Stone Land & Livestock Co. v. HBE
309 Neb. 970
| Neb. | 2021Background
- Stone Land & Livestock Co. sued HBE, LLP and Michael Arens on March 1, 2019, alleging incorrect tax advice related to a land sale.
- On April 8, 2019, HBE’s attorneys filed an "Appearance of Counsel" stating they were counsel of record for HBE and Arens.
- No service of process on HBE was completed within the six-month statutory deadline, and the case was inactive for nearly a year.
- On April 6, 2020, the district court dismissed the complaint without prejudice under Neb. Rev. Stat. § 25-217 for failure to timely serve the defendants.

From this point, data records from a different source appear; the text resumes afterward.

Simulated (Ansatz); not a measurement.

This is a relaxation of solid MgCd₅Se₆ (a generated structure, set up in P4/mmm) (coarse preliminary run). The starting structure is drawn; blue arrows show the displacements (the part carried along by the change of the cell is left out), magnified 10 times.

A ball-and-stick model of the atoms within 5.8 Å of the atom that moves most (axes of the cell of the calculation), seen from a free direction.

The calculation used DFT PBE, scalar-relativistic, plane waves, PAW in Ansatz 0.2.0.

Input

- Stone Land moved to reinstate, arguing the Appearance of Counsel constituted a "voluntary appearance" equivalent to service under § 25-516.01(1); the district court denied the motion and Stone Land appealed.
Issues
| Issue | Plaintiff's Argument | Defendant's Argument | Held |
|---|---|---|---|
| Whether an attorney-filed "Appearance of Counsel" is a "voluntary appearance" equivalent to service under § 25-516.01(1) | The Appearance of Counsel waived service (was equivalent to service) because it entered an appearance and ensured counsel would receive notice of filings | The filing only identified counsel and did not manifest an intent by the client to waive formal service or request substantive relief | The Appearance of Counsel did not constitute a voluntary appearance; it merely acknowledged counsel and did not demonstrate waiver of service; dismissal for failure to serve was affirmed |
Key Cases Cited
- Carlson v. Allianz Versicherungs-AG, 287 Neb. 628 (2014) (voluntary appearance equates to service when party requests general relief)
- Vopalka v. Abraham, 260 Neb. 737 (2000) (action dismissed when service not perfected within statutory deadline)
- J.S. v. Grand Island Pub. Schs., 297 Neb. 347 (2017) (filing that expressly waives service can constitute voluntary appearance)
- VRT, Inc. v. Dutton-Lainson Co., 247 Neb. 845 (1995) (attorney acts bind client under agency principles)
- In re Estate of Brinkman, 308 Neb. 117 (2021) (jurisdictional questions of law reviewed independently on appeal)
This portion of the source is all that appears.